Mary Cassatt

Facts about Mary Cassatt

Mary Cassatt died at 82 years old
Born: May 22, 1844
Died: June 14, 1926
Best known as: Painter of 1891's The Bath

     

Mary Cassatt Biography

Mary Cassatt was an American painter of the late 19th century, known for bold composition and fine detail in scenes of mother and child domesticity.

From a well-to-do family in Pennsylvania, she studied art at the Pennsylvania Academy of Fine Arts (1861-65) before heading off to tour Europe.

She visited Italy, Spain, Holland and France while studying and copying the masters, then settled in Paris around 1874.

Through her friendship with Edgar Degas she became associated with the Impressionists, and between 1879 and 1886 she participated in four exhibits.

An experimenter and student of technique, her 1891 collection of Japanese-inspired prints proved she was on her own course, distinct from Impressionism.

Her work is characterized by a mix of strong lines and soft palettes; most of her paintings feature day-to-day scenes of family, though Cassatt herself never married and had no children.

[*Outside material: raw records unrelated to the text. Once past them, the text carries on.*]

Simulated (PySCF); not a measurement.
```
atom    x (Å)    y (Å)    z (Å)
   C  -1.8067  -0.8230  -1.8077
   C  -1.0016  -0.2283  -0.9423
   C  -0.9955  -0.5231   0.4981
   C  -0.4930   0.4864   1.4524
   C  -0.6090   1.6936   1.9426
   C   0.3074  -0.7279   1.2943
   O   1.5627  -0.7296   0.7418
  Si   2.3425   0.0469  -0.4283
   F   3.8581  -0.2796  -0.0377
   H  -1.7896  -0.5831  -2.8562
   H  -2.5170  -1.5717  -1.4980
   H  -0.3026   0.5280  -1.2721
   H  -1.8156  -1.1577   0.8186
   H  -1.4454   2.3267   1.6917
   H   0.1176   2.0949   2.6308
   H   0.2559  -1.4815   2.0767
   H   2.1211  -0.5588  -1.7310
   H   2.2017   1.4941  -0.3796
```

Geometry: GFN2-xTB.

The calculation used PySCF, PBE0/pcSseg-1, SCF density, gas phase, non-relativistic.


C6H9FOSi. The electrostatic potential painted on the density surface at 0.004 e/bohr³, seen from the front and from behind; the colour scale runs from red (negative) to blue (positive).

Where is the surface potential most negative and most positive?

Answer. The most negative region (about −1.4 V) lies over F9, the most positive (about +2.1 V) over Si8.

Cassatt was a professional artist who made a good living in France, and she promoted French Impressionist artists in the U.S. by way of her brother Alexander, a successful railroad executive.

Some of her best-known paintings are The Bath (1891), The Boating Party (1894), The Morning Toilet (1886) and Mother Feeding A Child (1898). After 1910 her eyesight was failing, and she gave up painting altogether in 1914.

Extra credit

Allegheny City, her hometown, was annexed by the City of Pittsburgh in 1907.